Reputation: 111
I'm trying to learn how to use scrapy and python but I'm not an expert at all...
I have an empty file after crawling this page :
so.news.com and I don't understand why...
Here is my code :
import scrapy
class XinhuaSpider(scrapy.Spider):
name = 'xinhua'
allowed_domains = ['xinhuanet.com']
start_urls = ['http://so.news.cn/?keyWordAll=&keyWordOne=%E6%96%B0%E5%86%A0+%E8%82%BA%E7%82%8E+%E6%AD%A6%E6%B1%89+%E7%97%85%E6%AF%92&keyWordIg=&searchFields=1&sortField=0&url=&senSearch=1&lang=cn#search/0/%E6%96%B0%E5%86%A0/1/']
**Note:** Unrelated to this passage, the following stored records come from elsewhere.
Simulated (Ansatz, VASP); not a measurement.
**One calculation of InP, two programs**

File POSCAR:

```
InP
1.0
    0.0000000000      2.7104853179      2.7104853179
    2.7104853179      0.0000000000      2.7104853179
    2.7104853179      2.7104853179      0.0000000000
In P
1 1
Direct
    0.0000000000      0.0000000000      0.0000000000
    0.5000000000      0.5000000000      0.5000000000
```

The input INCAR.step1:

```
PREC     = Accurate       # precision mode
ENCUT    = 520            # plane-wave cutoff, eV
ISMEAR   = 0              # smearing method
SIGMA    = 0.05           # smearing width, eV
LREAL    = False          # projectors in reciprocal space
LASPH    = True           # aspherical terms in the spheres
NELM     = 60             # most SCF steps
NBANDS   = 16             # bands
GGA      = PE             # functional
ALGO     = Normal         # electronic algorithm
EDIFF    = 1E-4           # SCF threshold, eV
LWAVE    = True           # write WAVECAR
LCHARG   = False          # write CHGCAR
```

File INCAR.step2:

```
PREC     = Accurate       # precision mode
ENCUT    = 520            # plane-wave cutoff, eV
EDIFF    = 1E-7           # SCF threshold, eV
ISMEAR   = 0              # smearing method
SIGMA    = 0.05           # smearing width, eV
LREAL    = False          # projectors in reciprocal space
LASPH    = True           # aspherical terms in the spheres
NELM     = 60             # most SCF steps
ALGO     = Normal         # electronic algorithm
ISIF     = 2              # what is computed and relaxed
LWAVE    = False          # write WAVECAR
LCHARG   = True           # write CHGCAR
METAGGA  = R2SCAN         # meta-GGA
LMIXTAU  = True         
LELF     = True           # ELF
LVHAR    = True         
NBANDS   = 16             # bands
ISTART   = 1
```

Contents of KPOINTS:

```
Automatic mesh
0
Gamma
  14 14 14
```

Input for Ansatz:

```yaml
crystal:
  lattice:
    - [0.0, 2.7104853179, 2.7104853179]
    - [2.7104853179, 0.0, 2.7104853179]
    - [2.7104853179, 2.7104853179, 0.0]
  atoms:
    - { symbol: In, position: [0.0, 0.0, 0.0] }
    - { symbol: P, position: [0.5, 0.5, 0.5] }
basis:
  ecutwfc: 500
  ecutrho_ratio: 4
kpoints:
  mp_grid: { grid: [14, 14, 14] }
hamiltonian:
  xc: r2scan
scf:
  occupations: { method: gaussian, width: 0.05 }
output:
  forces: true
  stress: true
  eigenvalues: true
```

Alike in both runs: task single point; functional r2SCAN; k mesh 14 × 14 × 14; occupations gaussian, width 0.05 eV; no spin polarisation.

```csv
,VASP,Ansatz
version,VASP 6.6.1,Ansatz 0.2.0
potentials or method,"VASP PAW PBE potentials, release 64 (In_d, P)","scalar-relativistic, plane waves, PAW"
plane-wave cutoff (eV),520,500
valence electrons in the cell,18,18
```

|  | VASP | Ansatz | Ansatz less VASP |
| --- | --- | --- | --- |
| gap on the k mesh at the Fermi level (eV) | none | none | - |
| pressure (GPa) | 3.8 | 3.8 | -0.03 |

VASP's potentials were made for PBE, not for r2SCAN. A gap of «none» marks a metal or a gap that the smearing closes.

def parse(self, response):
#titles = response.css('#newsCon > div.newsList > div.news > h2 > a::text').extract()
#date = response.css('#newsCon > div.newsList > div.news> div > p.newstime > span::text').extract()
titles = response.xpath("/html/body/div[@id='search-result']/div[@class='resultCnt']/div[@id='resultList']/div[@class='newsListCnt secondlist']/div[@id='newsCon']/div[@class='newsList']/div[@class='news']/h2/a/text()").extract()
date = response.xpath("/html/body/div[@id='search-result']/div[@class='resultCnt']/div[@id='resultList']/div[@class='newsListCnt secondlist']/div[@id='newsCon']/div[@class='newsList']/div[@class='news']/div[@class='easynews']/p[@class='newstime']/span/text()").extract()
for item in zip(titles,date):
scraped_info ={
"title" : item[0],
"date" : item[1],
}
yield scraped_info
nextPg = response.xpath("/html/body/div[@id='search-result']/div[@class='resultCnt']/div[@id='pagination']/a[@class='next']/@href").extract()
if nextPg is not None:
print(nextPg)
This is the messenage in console:
2020-05-11 00:09:36 [scrapy.core.engine] DEBUG: Crawled (200) <GET http://so.news.cn/?keyWordAll=&keyWordOne=%E6%96%B0%E5%86%A0+%E8%82%BA%E7%82%8E+%E6%AD%A6%E6%B1%89+%E7%97%85%E6%AF%92&keyWordIg=&searchFields=1&sortField=0&url=&senSearch=1&lang=cn#search/0/%E6%96%B0%E5%86%A0/1/> (referer: None)
[]
Upvotes: 0
Views: 403
Reputation: 10666
You need always check page's source code (Ctrl+U
) in your browser. Content you see in your browser maybe loaded using XHR Javascript call. Here is code that works for me (I found correct start url using Chrome Developer Console):
import scrapy
import json
import re
class XinhuaSpider(scrapy.Spider):
name = 'xinhua'
# allowed_domains = ['xinhuanet.com']
start_urls = ['http://so.news.cn/getNews?keyWordAll=&keyWordOne=%25E6%2596%25B0%25E5%2586%25A0%2B%25E8%2582%25BA%25E7%2582%258E%2B%25E6%25AD%25A6%25E6%25B1%2589%2B%25E7%2597%2585%25E6%25AF%2592&keyWordIg=&searchFields=1&sortField=0&url=&senSearch=1&lang=cn&keyword=%E6%96%B0%E5%86%A0&curPage=1']
def parse(self, response):
data = json.loads(response.body)
for item in data["content"]["results"]:
scraped_info ={
"title" : item['title'],
"date" : item['pubtime'],
}
yield scraped_info
current_page = data['content']['curPage']
total_pages = data['content']['pageCount']
if current_page < total_pages:
next_page = re.sub(r'curPage=\d+', f"curPage={current_page + 1}", response.url)
yield scrapy.Request(
url=next_page,
callback=self.parse,
)
Upvotes: 1